April 18, 2017
G Suite for Education provides opportunities for students of all ages to learn and grow. When combined with a Chromebook or laptop, the core G Suite programs create a powerful platform for learning. By designing interactive learning experiences for students in the K-3 classroom with G Suite, we also provide opportunities for students to start building the skills that they will need to be successful in the intermediate grade levels and in our digital world.
Google Drawings for Interactive Activities
By engaging students in Google Drawings learning experiences, teachers are creating opportunities for students to engage in sequencing, classification, evaluating, analyzing, as well as demonstrating their understanding of math, language, social studies, or science concepts. Additionally, students are interacting with icons and menus, strengthening their touchpad or mouse skills, and navigating Google Drive as they work with files and folders. These activities also provide opportunities for students to begin to explore concepts such as URL, website, hyperlink, and file. Building working definitions for these concepts is a key component in successfully navigating more complex systems and sequences.

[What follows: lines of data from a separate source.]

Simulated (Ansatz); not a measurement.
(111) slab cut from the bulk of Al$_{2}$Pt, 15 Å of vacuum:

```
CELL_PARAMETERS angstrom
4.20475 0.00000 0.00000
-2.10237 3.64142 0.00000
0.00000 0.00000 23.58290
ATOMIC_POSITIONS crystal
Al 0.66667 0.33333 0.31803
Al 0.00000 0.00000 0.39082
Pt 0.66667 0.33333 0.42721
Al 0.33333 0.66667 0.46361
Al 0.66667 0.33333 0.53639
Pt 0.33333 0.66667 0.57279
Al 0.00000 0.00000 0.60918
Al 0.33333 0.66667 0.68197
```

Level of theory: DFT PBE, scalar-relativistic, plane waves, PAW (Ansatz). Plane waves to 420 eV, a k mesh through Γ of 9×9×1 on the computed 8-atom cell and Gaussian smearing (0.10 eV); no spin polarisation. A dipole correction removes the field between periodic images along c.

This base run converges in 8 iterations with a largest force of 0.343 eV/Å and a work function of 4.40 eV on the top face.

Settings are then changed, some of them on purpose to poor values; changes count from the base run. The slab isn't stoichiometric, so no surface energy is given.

Google Drawings provides a blank canvas for generating almost anything! It combines a drawing interface in which images can easily be moved and positioned with text boxes, creating a simple desktop publishing environment. Additionally, with all the same features as Docs — such as sharing, comments, revision history, and the explore tool — Google Drawings has great power!
Google Drawings provides gray space on either side of the drawing canvas where teachers can place images, text boxes, and other elements that can later be manipulated by students. Teachers can create a wide variety of interactive learning experiences in which students move images and text around as they work through sequencing and classification activities. Follow the links to see examples of both.
Using the new Explore function in Google Drawings, students can also search for images to complete graphic organizers, charts, or diagrams. Even math activities can be created easily using Google Drawings. Using the Insert Shape function, teachers can construct simple math manipulatives such as base-ten blocks or images representing coins. Tables can also be inserted for activities such as place value and simple data charting.
Google Forms with Image Responses
Google Forms has recently added the capability of inserting images as responses. For our youngest learners who may still be developing their reading skills, the option to associate an image can help them decode the written word. One example of a form for younger students might be a Morning Check-in. Second grade teacher Stacy O’Sadnick uses a morning check-in form with her students to get a better feel for how they are feeling each day. Stacy said that the answers in the form help her better meet her students’ needs. Another example of a Google Form for young students is a book vote or a shape recognition activity. Dawn Johnson, a Kindergarten teacher in Northern Illinois, uses Google Forms to create money recognition activities for her students. These activities are excellent formative assessment opportunities, helping to make student understanding and perspective visible to the teacher.
Google Slides to Make the Physical Digital
Although it is important to expose our K-3 students to digital learning environments and experiences, most of their day will be spent physically DOING. Primary students write, draw, cut, paste, move, sing, speak, and listen. The artifacts of learning that are created most frequently are physical – not digital. However, recording and chronicling these artifacts can be a great use of the opportunities created by G Suite and a Chromebook or laptop.
In Google Slides, the Insert Image option allows users to Take a Snapshot from the webcam of their laptop or Chromebook. By using this option to take pictures of physical artifacts of learning, students can record their work. This activity could be the beginning of a digital portfolio that might be used to chart growth and development over time and possibly shared with parents. But it could also just be an opportunity for students to practice skills such as taking digital pictures with the computer, inserting those images into slides, creating new slides, and typing letters into text boxes.
G Suite for EDU provides a platform for a wide variety of activities for K-3 students. Manipulating images and text in a drawing environment, responding to images in formative assessment activities, and making physical artifacts digital through the use of the webcam are just a few of the ways that G Suite can help students build the skills they need to be successful in our digital world!